In an effort to help espresso newbies (hey, there's nothing wrong with being an espresso newbie!) get better shots and more crema, my fellow alt.coffee regulars and I had various discussions on the ways and means to improve.
The result from my end was to come up with The Crema Rule, which, if followed, should ensure good shots with lots of crema. It is as follows:
The following instances:
- Fresh Beans plus
- Adequate machine plus
- Adequate tamp plus
- Adequate grind plus
- Fresh water
Will all equal a 25 second pour (from the time you activate the pump switch) for 2.5 oz (±0.5 oz) total volume for a double shot, which in turn virtually guarantees good, rich and full crema, not to mention a rich, thick shot.
Beans roasted 12-24 hours before you grind them are the freshest possible beans you could have, and definitely fresher than almost any storebought bean you could get. Most beans need to "degas" a bit after roasting, so 12 hours is a good wait time. Beans begin to oxidize almost immediately which in turn damages them. This means that beans capable of producing great crema a day after they were roasted might produce no crema at all 7 days after they were roasted (and kept in less any environment that contains oxygen, including your sealed tight jars). Fresh beans are key - and keep them whole until just before you want to brew. Don't pregrind - grind only seconds before you pull your espresso shot.
This means you have a pump driven machine (or a piston lever or spring lever machine) capable of heating water to desired brew temperatures (approx 192F-200F, or 90 to 96C at sea level). Further, the machine must be capable of delivering the water at least 9BAR (about 130PSI) of pressure in a consistent, sustained manner. It must also be able to maintain the brewing temperature during the shot. The machine should be well maintained and clean, especially around the brewhead and portafilter. There are many machines on the market capable of these parameters, priced as low as $50 for a refurbished model, or as high as $2000 or more.
While some people claim tamping your espresso ground coffee isn't necessary - let the dispersion screen (that screen in your brewhead of your machine) do the tamping - I say this is false and bad advice. So do most modern day espresso experts - tamping is a variable you must control on your own to get consistently great shots. Don't give up the variable. One noted expert, David Schomer, recommends a 30 pound tamp. The book Espresso Chemistry, by Andrea Illy, also recommends a suitable (and heavy) tamping for proper brewing controls.

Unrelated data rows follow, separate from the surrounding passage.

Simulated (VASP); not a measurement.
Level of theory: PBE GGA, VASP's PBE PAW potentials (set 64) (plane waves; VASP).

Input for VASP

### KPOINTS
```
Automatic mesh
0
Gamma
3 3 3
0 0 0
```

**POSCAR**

How do you know what 30 pounds of pressure is? Take your tamper and portafilter to the bathroom, and tamp on the scale - see what 30 lbs of pressure is like. Why tamp at 30 pounds? 20lbs or less allows too much water to find a "path of least resistance" around your grinds, instead of fully saturating it. The result is less extraction from your grounds. More than 30 pounds shouldn't be necessary, unless you're compromising for a coarse grind (see below). Note, Schomer's commentary is based on commercial grade machines, but is a good rule for home machines as well.
This goes hand in hand with your tamp. You should grind to a fineness that, tied in with a 30 lb tamping pressure, delivers you a 25 second shot. If your shots are too short in time for 2.5 oz in a double, grind finer. If your shots are too long in time, grind coarser. If you aren't capable of grinding fine enough, you need a newer, probably more expensive grinder, preferably a conical grinder like the Solis Maestro, a flat burr model like the Saeco M2002 models, semi-pro flat burr models like the Rancilio Rocky or Innova grinders, or my personal choice these days - the Mazzer Mini (expensive though - $399 to $600 depending on where you buy).
This one is a given, and quite obvious. Use fresh filtered water. Espresso is 97-98% water after all. Why use something less than perfect?